I had no idea what I wanted to do next. My dream of being a professional writer seemed to have gone out of the window. I didn’t know how to retrieve it and looked around for just any old job to fill in the time while I thought about life, the universe and everything. (which, as far as I remember, was published round about the same time. Or at least broadcast. Maybe I need to look that fact up to be sure.)
So I spent a summer selling shoes and serving coffees and clearing tables in a nightclub and washing glasses and generally having a good time. I worked as a waitress in a local pub and met a ghost from my past who ultimately saved me from a fate worse than death but also taught me to like Scotch, so I guess that’s evens then. Scotch is a vicious drink and I know why a lot of sots people are punchy. Whisky does that to me. I’ll hit anyone if I get drunk on whisky. I even nicked a policeman’s helmet once but that’s a whole other story. On the other hand, whiskey (with an e) from the Emerald Isle is a different thing altogether. They triple distil it, so it removes some of the junk that makes the other stuff so harsh and presumably makes the scots angry. In Ireland they sip it, wth plenty of water, and sing amiably until they slide not so gracefully under the table and snore gently till morning. Some bitter Irish widows might disagree about all that, but I digress. Where was I?  Oh yes, the dream of being a writer.

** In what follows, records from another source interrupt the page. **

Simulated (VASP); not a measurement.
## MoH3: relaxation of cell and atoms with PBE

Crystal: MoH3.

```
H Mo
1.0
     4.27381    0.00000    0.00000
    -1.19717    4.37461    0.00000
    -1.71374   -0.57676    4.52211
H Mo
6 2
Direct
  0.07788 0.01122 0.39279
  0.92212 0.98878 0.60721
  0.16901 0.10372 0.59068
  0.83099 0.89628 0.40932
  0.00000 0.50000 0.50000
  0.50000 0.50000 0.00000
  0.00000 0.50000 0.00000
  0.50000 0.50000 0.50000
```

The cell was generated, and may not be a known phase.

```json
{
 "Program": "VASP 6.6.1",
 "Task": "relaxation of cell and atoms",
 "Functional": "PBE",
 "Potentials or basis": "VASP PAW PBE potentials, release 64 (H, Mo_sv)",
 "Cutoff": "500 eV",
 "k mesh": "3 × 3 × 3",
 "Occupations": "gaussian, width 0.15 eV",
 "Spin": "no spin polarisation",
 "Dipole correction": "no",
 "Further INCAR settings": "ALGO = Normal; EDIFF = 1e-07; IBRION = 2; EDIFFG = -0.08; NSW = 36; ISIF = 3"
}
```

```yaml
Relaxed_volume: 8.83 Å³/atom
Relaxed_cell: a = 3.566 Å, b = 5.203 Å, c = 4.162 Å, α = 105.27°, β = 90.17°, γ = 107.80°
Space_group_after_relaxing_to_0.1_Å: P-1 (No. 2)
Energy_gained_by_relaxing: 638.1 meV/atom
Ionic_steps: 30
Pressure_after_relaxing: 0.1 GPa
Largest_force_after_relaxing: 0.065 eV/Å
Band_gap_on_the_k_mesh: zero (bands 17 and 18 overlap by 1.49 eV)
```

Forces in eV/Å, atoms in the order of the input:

One morning I was most surprised to find a cutting from a newspaper on the table in the lounge. I was back living at hme, of course, and having difficulty adjusting to the fact that parents expect you to tell them where you’re going and what time you’ll be back and all that other rigmarole. I’d had a year of being my own boss so I wasn’t happy about it, but give Mother her due (not something I do often) she seemed to understand what was actually missing from my life. The press cutting was an advert for a course in journalism: 12 months of learning how to write for newspapers with a fair chance of finding a job on one at the end.  I applied. Mother was deeply surprised that something she suggested had gone down so well and told me the tale of the gypsy fortune teller who said  she would one day have a child who worked in the newspaper world. Mind you, the woman also told her that one day she’d live in a cottage with roses round the door but she never did. I’m not sure what else was in the tea leaves but I’ll give her the benefit of the doubt and say two out of three ain’t bad!

It was a great course. There was law and public administration which I enjoyed immensely and even considered giving up on journalism to become a solicitor, but I stuck with the Sheffield year and never really regretted it. Particularly when I found myself becoming a court reporter and writing about the law, rather than practising it. I was good at law, and even remembered enough of it years later to upset a fellow student because I could have done her case law exam and she couldn’t.  I’d been a court reporter for more than a decade by then and she was on her first year of lawyer learning.  And so the dream came true, albeit a long way round. Eventually I even wrote about science.  But first and foremost I was a journalist and that taught me a whole raft of skills that I’ve put to good use ever since.